Take time before time takes you!
They say I'm old-fashioned, and live in the past, but sometimes I think progress progresses too fast!
Dr Seuss
The problem with time is that there’s never enough of it! It slips through your fingers, can drag on forever, sometimes feels like you’re on that hamster wheel and other times like you are simply marking time. In the 100-meter sprint one-hundredths of a second can separate first from last place. In a marathon the difference can be minutes, even hours. It takes 22 months for an elephant to gestate, 22 days for a mouse. We set our clocks to rise in the morning, whether it’s at 4am or 8am, based on our morning routine (exercise, meditation, showering, breakfast, commute, etc), timing it down to the minute, so we can be “on time” to work and the duties that await us throughout our day.
Time! What an absolutely bonkers concept, what an indefinable measure, one that we’ve divided into segments based on the earth’s rotation around the sun into years, months, days, hours, minutes and seconds, I mean, it makes sense but why are we so defined by time.
Time can be your friend or adversary, depending on how you choose to have a relationship with it. It’s all a matter of tuning in, of becoming aware of the pace at which you are designed to travel through the world, acknowledging that and being at peace with it.
As regular readers know, I caught the yoga bug After a bit of a slow start, I have now fallen into a place where I look forward to my practice rather than slightly dread it as I do with other forms of exercise or going to the Gym. I’m starting to understand that not only does yoga challenge my body, it calms my so that I feel more centred and refreshed post-practice. Yoga has taken some of that precious time in my life however, I feel it’s time well spent and time that I ultimately get back.
In Yoga almost all postures, kriyas, meditations and mantras involve a time factor. It’s a way to create a particular vibrational effect on your being by holding the space with discipline, focus, and an inner calm. Creating a time boundary gives you, a goal allowing you to continue to improve and elevate your practice. When you set the timer for ten minutes to do a particularly challenging position and let yourself go into it deeply, surrendering to whatever physical or mental discomfort there may be, committing yourself to “keep up” until the alarm goes off and you take a deep inhalation of breath, then time is beautiful, it is your ally. Using time to “confine” you is one of those yogic paradoxes that allows for the amazing possibility that you will experience a sense of timelessness, of floating free in the eternal sea of now.
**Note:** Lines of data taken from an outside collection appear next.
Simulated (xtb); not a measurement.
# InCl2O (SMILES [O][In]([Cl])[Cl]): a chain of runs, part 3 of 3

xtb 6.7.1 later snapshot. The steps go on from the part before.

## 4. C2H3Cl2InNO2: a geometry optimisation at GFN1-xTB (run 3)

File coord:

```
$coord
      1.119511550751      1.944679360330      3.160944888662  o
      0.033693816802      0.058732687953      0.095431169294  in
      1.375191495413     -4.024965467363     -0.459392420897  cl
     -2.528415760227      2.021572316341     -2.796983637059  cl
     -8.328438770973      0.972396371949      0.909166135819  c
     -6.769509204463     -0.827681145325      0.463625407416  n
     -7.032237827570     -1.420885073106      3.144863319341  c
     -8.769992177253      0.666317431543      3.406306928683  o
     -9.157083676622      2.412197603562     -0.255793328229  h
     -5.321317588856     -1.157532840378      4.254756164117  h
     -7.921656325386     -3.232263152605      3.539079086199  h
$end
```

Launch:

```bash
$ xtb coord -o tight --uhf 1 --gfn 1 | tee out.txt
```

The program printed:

Enjoy this lovely poem by Kahlil Gibran.
Time by Xxi
And an astronomer said, "Master, what of Time?"
And he answered:
You would measure time the measureless and the immeasurable.
You would adjust your conduct and even direct the course of your spirit according to hours and seasons.
Of time you would make a stream upon whose bank you would sit and watch its flowing.
Yet the timeless in you is aware of life's timelessness,
And knows that yesterday is but today's memory and tomorrow is today's dream.
And that that which sings and contemplates in you is still dwelling within the bounds of that first moment which scattered the stars into space.
Who among you does not feel that his power to love is boundless?
And yet who does not feel that very love, though boundless, encompassed within the centre of his being, and moving not form love thought to love thought, nor from love deeds to other love deeds?
And is not time even as love is, undivided and paceless?
But if in you thought you must measure time into seasons, let each season encircle all the other seasons,
And let today embrace the past with remembrance and the future with longing.